A franchise can even be a way of “buying a job” for those with retirement savings or redundancy payouts. But is it right for you? Here are some of the pros and cons that you need to consider.
Five Big Positives
– You are your own boss and you own your own business.
– You lower the risk of failure by starting in a business that’s already been proven elsewhere.
– The business comes to you as a package. Usually everything from the products to the look of the business and the operating system is included in the franchise.
– The franchise has a name people already know. You don’t have to build up recognition from a zero base.
– You have the assistance of the franchiser in sourcing products, in providing training and in your marketing.
Five Big Negatives
– You have to follow the directions of the franchiser in just about every aspect of the business so you’re not really independent.
– A percentage of everything you sell usually goes to the franchiser on top of franchise fees and a contribution to shared promotional costs.
– Your sources of supply are limited to those stipulated by the franchiser.
– If the franchiser has financial problems it can impact on your business as well.
– If there’s a disagreement between the franchiser and yourself it’s possible for your franchise agreement to be terminated (or not renewed) and put you out of business.
So What’s the Answer?
There are these and many other reasons both for and against buying a franchise but generally a franchise offers a range of advantages over starting your own business from scratch. Whether it’s really for you depends largely upon the type of person you are.
Understand that no franchise comes with a guarantee of profits. Every business is an independent operating entity that will largely succeed or fail on its own merits. Although the franchiser dictates the terms on which you trade, your own input into the business will have an influence on the bottom line.
You have to follow someone else’s way of doing business. If you can’t see yourself doing that (and many very good managers are simply too independent to accept this) then a franchise isn’t for you.

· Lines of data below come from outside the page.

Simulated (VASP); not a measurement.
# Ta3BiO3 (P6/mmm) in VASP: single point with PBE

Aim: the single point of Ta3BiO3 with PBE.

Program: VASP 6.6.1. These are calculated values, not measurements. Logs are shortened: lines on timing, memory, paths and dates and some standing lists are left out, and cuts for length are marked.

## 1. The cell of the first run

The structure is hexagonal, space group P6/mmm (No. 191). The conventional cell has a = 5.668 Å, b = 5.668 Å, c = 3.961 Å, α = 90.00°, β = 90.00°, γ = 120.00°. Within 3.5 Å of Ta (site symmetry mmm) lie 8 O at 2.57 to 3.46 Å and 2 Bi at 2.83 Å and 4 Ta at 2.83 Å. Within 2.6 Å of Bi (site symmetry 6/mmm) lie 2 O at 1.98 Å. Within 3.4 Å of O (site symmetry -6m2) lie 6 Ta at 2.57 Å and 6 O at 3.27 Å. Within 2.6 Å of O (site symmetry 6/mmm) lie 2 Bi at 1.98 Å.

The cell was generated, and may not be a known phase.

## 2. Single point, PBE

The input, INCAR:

The franchise you buy should be in an area you can both relate to and enjoy. Even if the business makes money, experience shows that a franchisee needs to enjoy it to really stay with it and realize its potential.
Not all franchises are going to work, regardless of what their salespeople or literature may say. Some will fall by the wayside for one reason or another, taking their franchisees with them when they close. To avoid becoming part of a corporate wreck you need to do your own research on any franchise opportunity.
Start by talking with other franchisees. Ask them how they feel about their own business, about the franchiser and about the money they’re making. What are their thoughts on the future of the franchise? Are they getting value for money from their investment?
Examine the franchise agreement carefully. Make sure it’s not all slanted in favor of the franchiser; the best franchising relationships are reasonably equal partnerships although it’s normal for the franchiser to protect their interests from franchisees who let down the system.
Get an accurate picture of the costs of the franchise — what it will cost to set up the business and what ongoing fees, levies and so on have to be paid. How long has the franchise been going and how successful is the franchiser’s business?
Finally, do you have enough capital to enter into the franchise? There’s nothing worse than finding out you’ve exhausted your resources just as more are needed to keep things going. Franchises are never a cheap way to get into business, but they are a way with a few more certainties than going it alone.